Question

I just noticed a common mistake when I was thinking about the answer to the question \(3x^2 = 18x, x = ?\).

\(\textbf{Wrong way:}\)

Divide both sides by \(3\).
\( \color{Black}{\Rightarrow x^2 = 6x }\)

Divide both sides by \(x\).
\(x = 6\)

I admit that it does it for \(6\), but we are missing one solution.

\(\textbf{Correct way:}\)

Form a quadratic equation from the given:
\(\Rightarrow 3x^2 - 18x = 0\)

Divide both sides by \(3\).
\(\Rightarrow x^2 - 6x = 0\)

Factor.
\(\Rightarrow x(x - 6) = 0\)

Use the zero-product rule now.

Answer 1

I hope that this prevented you from committing mistakes in the future.

Answer 2

You know this now??

Answer 3

?

Answer 4

The degree of x is here 2 that is sufficient to tell that there must be two values of x..

Answer 5

Yeah. But that's not exactly what I pointed out here.

Answer 6

Also, \(x^2 + 10x + 25 = 0\) has only one solution, so your statement doesn't apply always.

Answer 7

It has two solutions dear..

The condition is D = 0 here which says that the two solutions are real and equal here..

x = -5 here..

Answer 8

so i cannot just divide by x when ever i feel like it eh,?

Answer 9

In this case - no.

Answer 10

i can always divide by three though ,

Answer 11

Yes you can divide by constant but you don't know the value of x because it is a variable so its values can be 0..

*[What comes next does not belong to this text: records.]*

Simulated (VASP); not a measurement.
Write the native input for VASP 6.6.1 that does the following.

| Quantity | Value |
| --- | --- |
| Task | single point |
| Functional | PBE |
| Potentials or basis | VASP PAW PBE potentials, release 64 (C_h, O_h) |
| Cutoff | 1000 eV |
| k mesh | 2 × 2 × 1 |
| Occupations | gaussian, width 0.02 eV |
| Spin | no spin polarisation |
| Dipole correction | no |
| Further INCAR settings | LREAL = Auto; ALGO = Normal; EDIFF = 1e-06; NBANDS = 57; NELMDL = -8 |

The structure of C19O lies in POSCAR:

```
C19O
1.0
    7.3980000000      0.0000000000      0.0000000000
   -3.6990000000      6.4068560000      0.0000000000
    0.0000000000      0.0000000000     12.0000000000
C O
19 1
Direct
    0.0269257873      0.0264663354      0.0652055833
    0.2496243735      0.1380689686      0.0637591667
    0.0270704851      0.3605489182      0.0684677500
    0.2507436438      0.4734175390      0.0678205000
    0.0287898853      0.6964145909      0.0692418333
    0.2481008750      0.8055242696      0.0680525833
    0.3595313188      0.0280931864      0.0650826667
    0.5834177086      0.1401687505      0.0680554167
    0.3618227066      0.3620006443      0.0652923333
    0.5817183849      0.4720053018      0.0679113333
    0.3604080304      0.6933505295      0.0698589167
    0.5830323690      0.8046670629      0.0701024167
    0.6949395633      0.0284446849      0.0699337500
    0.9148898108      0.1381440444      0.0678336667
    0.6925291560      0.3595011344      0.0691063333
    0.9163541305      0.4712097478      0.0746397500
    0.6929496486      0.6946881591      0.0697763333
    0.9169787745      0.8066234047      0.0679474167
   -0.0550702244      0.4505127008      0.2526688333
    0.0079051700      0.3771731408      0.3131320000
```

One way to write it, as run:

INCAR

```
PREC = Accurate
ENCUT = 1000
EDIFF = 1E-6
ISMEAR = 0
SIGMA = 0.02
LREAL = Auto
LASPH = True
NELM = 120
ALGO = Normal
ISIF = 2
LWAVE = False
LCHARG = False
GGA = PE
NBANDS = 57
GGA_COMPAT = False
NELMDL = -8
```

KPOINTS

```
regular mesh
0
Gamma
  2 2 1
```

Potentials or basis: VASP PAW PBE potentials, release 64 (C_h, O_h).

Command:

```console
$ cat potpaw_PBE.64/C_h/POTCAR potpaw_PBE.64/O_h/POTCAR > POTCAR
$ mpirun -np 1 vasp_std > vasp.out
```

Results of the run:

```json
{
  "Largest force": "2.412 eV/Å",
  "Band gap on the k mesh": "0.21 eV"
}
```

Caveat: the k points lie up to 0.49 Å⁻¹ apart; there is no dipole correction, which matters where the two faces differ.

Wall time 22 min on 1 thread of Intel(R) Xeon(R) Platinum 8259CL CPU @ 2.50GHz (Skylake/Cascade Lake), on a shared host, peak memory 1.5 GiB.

So dividing by 0 is always avoided..

Answer 12

Yep yep

Answer 13

ok, i understand now

Answer 14

Actually Parth, you skipped a step:

Factor out the three first:

\(3x(x - 6) = 0\)

Then, divide by 3:

\(x(x-6)=0\)

Anytime you divide by a variable, you are eliminating a solution set, so it is definitely an algebraic a "no-no".